Hao Liang
Hao Liang: Pape Satàn Aleppe
$15
“Even as the sails inflated by the wind
Involved together fall when snaps the mast,
So fell the cruel monster to the earth.”
— Dante Alighieri, Canto VII, Inferno
This booklet accompanies Gladstone's first solo exhibition with Hao Liang, taking place in the fall of 2024 in Brussels. The enigmatic phrase “Pape Satàn Aleppe,” uttered by Pluto in Dante’s Inferno and defying centuries of interpretation, sets the tone for Hao Liang’s thought-provoking show. By adopting this cryptic title, the exhibition amplifies the calculated ambiguity inherent in Hao Liang’s works, inviting the viewer to grapple with layers of meaning at the intersection of visual history, literary allusion, and philosophical inquiry.
Hao Liang’s work is characterized by its contemplative nature and rich intertextuality, fostering dialogue with a historical material approach that engenders multiple interpretive possibilities through the interplay of analogies and contradictions. With a family background in filmmaking, Hao Liang’s work naturally exudes a captivating cinematic quality.

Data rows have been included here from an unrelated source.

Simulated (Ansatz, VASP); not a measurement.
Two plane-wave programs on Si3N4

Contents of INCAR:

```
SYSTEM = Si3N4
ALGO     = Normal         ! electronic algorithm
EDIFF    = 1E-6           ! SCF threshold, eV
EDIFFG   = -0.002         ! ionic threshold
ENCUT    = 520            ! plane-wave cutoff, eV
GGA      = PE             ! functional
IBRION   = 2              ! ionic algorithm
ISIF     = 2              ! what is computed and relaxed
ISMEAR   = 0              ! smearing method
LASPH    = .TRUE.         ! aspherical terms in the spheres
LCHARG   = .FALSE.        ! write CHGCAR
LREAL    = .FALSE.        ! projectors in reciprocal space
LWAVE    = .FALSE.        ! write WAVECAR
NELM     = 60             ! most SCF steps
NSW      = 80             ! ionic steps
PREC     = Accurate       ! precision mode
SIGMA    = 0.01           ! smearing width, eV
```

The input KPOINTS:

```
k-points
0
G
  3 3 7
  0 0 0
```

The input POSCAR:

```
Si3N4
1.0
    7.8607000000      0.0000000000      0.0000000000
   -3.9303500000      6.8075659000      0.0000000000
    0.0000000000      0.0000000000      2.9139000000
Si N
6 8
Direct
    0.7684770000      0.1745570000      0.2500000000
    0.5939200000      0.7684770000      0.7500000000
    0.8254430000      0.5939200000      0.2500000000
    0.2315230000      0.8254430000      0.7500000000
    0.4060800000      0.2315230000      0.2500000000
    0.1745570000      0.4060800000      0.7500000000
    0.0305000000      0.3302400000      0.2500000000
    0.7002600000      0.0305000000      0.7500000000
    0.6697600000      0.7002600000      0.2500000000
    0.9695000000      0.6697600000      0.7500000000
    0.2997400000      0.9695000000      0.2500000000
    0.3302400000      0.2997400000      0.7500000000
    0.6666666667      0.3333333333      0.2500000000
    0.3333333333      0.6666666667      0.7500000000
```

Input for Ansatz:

Drawing parallels with Dante’s Inferno and echoing Li Shangyin’s melancholic poetry, Hao Liang navigates this powerful interplay with nuanced precision. His visual storytelling evokes the collapse of power structures—akin to Pluto’s defeat by Virgil and Dante’s divine protection—symbolizing vulnerability in the twisting water of time. By synthesizing diverse cultural and historical references, from classical literature to contemporary concerns, Hao Liang constructs a narrative deeply rooted in tradition yet strikingly modern. His artistic vision, exemplified in this exhibition, masterfully interweaves enigmatic narratives that bridge the turbulent past with the fragile present.